Sphinx of Black Quartz, Judge My Vow
This was presented as a sentence that uses all letters of the alphabet, like “The quick brown fox jumped over the lazy dog,” but is, of course, way cooler. This made me think that maybe I should come up with such a sentence. Maybe you should, too. Any I receive will receive the reward of being published here, which, you must admit, is a rare reward. (Of course, you must first nail down your “x” and “z” words, and build the sentence from there.)
THE GOING RATE
–Rate for not saying anything about Trump: $130,000 (Stormy)
–Rate for saying good things about Trump: $180,000 (Omarosa)
Of course, saying good things involves more effort than not saying anything, so it’s only fair.

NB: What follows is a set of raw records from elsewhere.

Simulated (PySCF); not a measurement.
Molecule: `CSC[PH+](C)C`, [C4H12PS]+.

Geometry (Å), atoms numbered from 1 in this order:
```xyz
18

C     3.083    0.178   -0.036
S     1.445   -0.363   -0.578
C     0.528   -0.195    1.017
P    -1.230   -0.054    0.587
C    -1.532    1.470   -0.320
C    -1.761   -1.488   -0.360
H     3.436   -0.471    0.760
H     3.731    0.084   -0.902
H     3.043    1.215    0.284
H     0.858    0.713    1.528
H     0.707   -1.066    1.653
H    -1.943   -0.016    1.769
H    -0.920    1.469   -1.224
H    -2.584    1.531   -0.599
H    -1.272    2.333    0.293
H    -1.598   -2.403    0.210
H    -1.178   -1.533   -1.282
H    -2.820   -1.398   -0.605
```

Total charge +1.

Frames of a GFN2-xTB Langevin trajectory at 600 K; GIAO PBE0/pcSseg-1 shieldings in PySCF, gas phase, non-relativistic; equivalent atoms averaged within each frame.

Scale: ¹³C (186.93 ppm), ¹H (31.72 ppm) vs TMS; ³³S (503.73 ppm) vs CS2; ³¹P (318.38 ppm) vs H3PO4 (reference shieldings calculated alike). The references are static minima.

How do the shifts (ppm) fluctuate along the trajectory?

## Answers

CRITIQUE OF TED NUGENT LYRICS
Leaving aside “Wang Dang Sweet Poontang” (“Wang dang, what a sweet poontang, she looks so sweet while she’s yankin’ my meat”), there’s “Sweet Sally”:
“Sweet Sally, she’s a friend of mine
Her long legs in an evening gown
Her black hair just hangin’ down
Sweet Sally likes it double-time
Sweet Sally likes it all the time
Sweet Sally, she’s a friend of mine”
I detect a certain shallowness in this friendship.
COSMO HOROSCOPE, 1984
You thought I’d forgotten these, didn’t you? Anyway, here’s
Beauty for Libra: “Stay just as sweet (and wanton) as you are, but don’t neglect grooming; manicured hands, squeaky-clean hair enhance your witchery.” Yes, clean hair always enhances a woman’s witchery.
And speaking of Cosmopolitan, this month’s cover features “Booty Mania! Belfies, butt facials, and more!” Now, my butt can hold its own in any competition, but you won’t be seeing pictures of it on Facebook. Though I am curious as to what a “butt facial” might involve (even though it reminds me of an unfortunate South Park episode). Plus, one shudders to think what “and more!” might be. OK, I’ll look at the article at Walgreen’s tomorrow. Maybe I’ll actually buy the issue, so I can report back to you. You people are so demanding.
Looking back at previous posts, I see that in May 2013, someone said they would “pay to see me drunk.” Unfortunately, I didn’t note who that was. Is the offer still valid?
And I forgot to add a picture to this post before I started it, so…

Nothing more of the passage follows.